Beaker
Not on view
Unlike gold, which was available as nuggets and flakes in alluvial deposits and worked by metal artists of Peru’s North Coast since at least the first millennium BCE, working silver was a more complex process. Silver had to be sourced in veins in the highlands and then smelted (separated from other minerals) and refined. Chimú metalsmiths mastered the necessary technologies and brought silver working to new heights after 1000 CE. Silver was used to create items of personal adornment, but it was especially popular for drinking and serving vessels such as this tall flaring beaker, elegant in its minimalist simplicity.
This vessel was reportedly part of a large group of silver objects recovered from a single site on Peru’s North Coast—in one account, the site of Mocollope, in the Chicama Valley; in another, in the Moche Valley, near Chan Chan, capital of the Chimú kingdom. The group includes a range of forms, from plain beakers to containers in the form of human figures and animals. Chimú leaders, and the lords of another North Coast dynasty, known as Lambayeque or Sicán, dedicated far more resources to the creation of impressive drinking vessels in silver and gold than their predecessors. The presence of such a large number of capacious beakers speaks to a reorientation in ritual practice toward larger, more inclusive gatherings. Filled with maize beer, known as chicha, such vessels were part of convivial celebrations that were the building blocks of community formation. Drinking rituals were about communing with divine powers, but they were also about establishing, strengthening, and delineating relations among humans.
Chan Chan itself was famed for its artists, and a striking percentage of the population, perhaps twelve thousand in this city of forty thousand, was engaged with craft production (Topic, 1990). The city was a rich prize for the Incas when they conquered the North Coast around 1475 CE; later historical accounts note that the Inca captured the Chimú silversmiths and pressed them into service in Cusco, the Inca capital high in the Andes. Other Chimú metalworkers were relocated to the Lake Titicaca region (Zori, 2016). This strategy of breaking up conquered polities was designed to diffuse the Chimú kingdom’s power and potential threat. The Incas’ keen interest in metalworking, however, also reminds us of the importance of these ritual objects and their makers in Andean statecraft.

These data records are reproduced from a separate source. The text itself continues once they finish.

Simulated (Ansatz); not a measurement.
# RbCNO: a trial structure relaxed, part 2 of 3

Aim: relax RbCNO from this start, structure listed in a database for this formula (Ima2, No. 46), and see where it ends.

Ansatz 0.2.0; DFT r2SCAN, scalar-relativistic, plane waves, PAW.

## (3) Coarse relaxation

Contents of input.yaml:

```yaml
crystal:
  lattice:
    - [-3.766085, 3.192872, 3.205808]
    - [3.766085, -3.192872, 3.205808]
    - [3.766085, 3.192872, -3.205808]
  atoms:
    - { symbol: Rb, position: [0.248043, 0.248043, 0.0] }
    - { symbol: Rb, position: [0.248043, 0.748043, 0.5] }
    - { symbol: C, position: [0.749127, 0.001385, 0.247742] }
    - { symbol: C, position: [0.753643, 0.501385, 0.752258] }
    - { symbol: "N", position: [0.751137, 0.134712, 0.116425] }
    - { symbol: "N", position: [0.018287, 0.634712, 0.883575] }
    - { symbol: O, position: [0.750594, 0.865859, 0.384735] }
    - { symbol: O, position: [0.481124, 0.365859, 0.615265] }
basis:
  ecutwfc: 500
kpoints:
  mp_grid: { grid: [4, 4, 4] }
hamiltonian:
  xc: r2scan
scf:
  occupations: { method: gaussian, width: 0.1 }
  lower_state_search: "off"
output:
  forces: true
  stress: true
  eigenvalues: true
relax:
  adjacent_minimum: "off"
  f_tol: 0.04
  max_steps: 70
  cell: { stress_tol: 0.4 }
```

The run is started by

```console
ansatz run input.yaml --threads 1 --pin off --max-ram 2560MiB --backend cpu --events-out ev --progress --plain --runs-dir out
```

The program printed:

Joanne Pillsbury, Andrall E. Pearson Curator, Arts of the Ancient Americas, 2025
References and Further Reading
Pillsbury, Joanne. “Drinking with Dead Kings: Ritual and Rulership in the Kingdom of Chimor. World Art, 15(1)(2025): 193–228. https://doi.org/10.1080/21500894.2025.2449865
Topic, John R. “Craft Production in the Kingdom of Chimor.” In The Northern Dynasties: Kingship and Statecraft in Chimor, edited by Michael E. Moseley and Alana Cordy-Collins, 145–76. Washington D.C.: Dumbarton Oaks Research Library and Collection, 1990.
Zori, Colleen. “Valuing the Local: Inka Metal Production in the Tarapacá Valley of Northern Chile.” In Making Value, Making Meaning: Techné in the Pre-Columbian World, edited by Cathy Lynne Costin, 167–92. Washington, D.C.: Dumbarton Oaks Research Library and Collection, 2016.